Today the Rally chart reappeared. This chart is from "The Impact of Agile Quantified."
This chart shows a performance index. But, a VERY critical caveat of the report is...
The findings in this document are extracted by looking for correlations between decisions or behaviors (keeping teams stable, setting your team sizes to between five and nine, keeping your work in process— WiP—low, etc.) and outcomes as measured by the dimensions of the SDPI. As long as the correlations meet certain statistical requirements, we report them here. However, correlation does not necessarily mean causation. For example, just because we show that teams with low average WiP have one-quarter as many defects as teams with high WiP, doesn’t necessarily mean that if you lower your WiP, you’ll reduce your defect density to one-quarter of what it is now. The effect may be partially or wholly related to some other underlying mechanism.
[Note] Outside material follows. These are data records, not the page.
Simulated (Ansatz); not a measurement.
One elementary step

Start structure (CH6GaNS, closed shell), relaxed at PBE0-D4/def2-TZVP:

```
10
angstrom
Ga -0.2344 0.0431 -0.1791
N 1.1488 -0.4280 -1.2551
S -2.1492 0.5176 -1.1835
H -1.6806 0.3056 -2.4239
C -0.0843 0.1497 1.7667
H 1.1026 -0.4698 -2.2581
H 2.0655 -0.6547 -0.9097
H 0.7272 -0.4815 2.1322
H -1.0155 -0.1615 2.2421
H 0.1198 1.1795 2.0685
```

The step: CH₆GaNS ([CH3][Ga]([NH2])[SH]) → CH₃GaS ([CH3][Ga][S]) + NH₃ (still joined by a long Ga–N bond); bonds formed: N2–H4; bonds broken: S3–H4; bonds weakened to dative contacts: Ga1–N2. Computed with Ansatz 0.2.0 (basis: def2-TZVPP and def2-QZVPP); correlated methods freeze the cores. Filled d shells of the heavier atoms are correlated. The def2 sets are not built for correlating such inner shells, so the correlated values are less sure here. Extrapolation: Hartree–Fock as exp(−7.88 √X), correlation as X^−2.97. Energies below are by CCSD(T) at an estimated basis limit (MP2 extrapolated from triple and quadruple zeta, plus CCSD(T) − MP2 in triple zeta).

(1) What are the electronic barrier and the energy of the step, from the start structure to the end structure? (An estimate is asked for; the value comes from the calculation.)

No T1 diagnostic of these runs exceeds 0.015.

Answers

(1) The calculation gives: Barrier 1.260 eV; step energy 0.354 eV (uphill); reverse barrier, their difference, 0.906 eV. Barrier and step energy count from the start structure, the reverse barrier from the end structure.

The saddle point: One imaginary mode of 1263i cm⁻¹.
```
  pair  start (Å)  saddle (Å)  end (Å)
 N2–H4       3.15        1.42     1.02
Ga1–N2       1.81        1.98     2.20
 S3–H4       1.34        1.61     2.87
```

What's missing from the chart is a critical understanding - for all the projects sampled, the chart doesn't show the probability density function for all the samples.
As well in the report, there are some other statistical errors. For example, when the responsiveness index is used, Little's Law is mentioned. Little's Law assumes that all the arriving work is I.I.D. That is Independent Identically Distributed. This is rare in software development. That would mean the effort (duration) of each job arriving in the Kanban is drawn from the same underlying probability Distribution (PDF) and each Job is Independent of the other jobs. This is the case for people arriving in line at the Bank of America to deposit checks. But not likely true for software development jobs arriving in the Kanban queue.
The next issue is Correlation is NOT Causation unless the Root Cause Analysis is done to show WHY that correlation should exist.
Another statistical issue is the chart showing #Noestimates versus other types of estimates. The Performance Index of #Noestimates in the chart above shows differences from Scrum and Lightweight Scrum
But the sample space of the total population of projects with #Noestmates as their estimating technique is only 3% of the total population. This creates a small sample size error when including those numbers in the overall assessment of impact.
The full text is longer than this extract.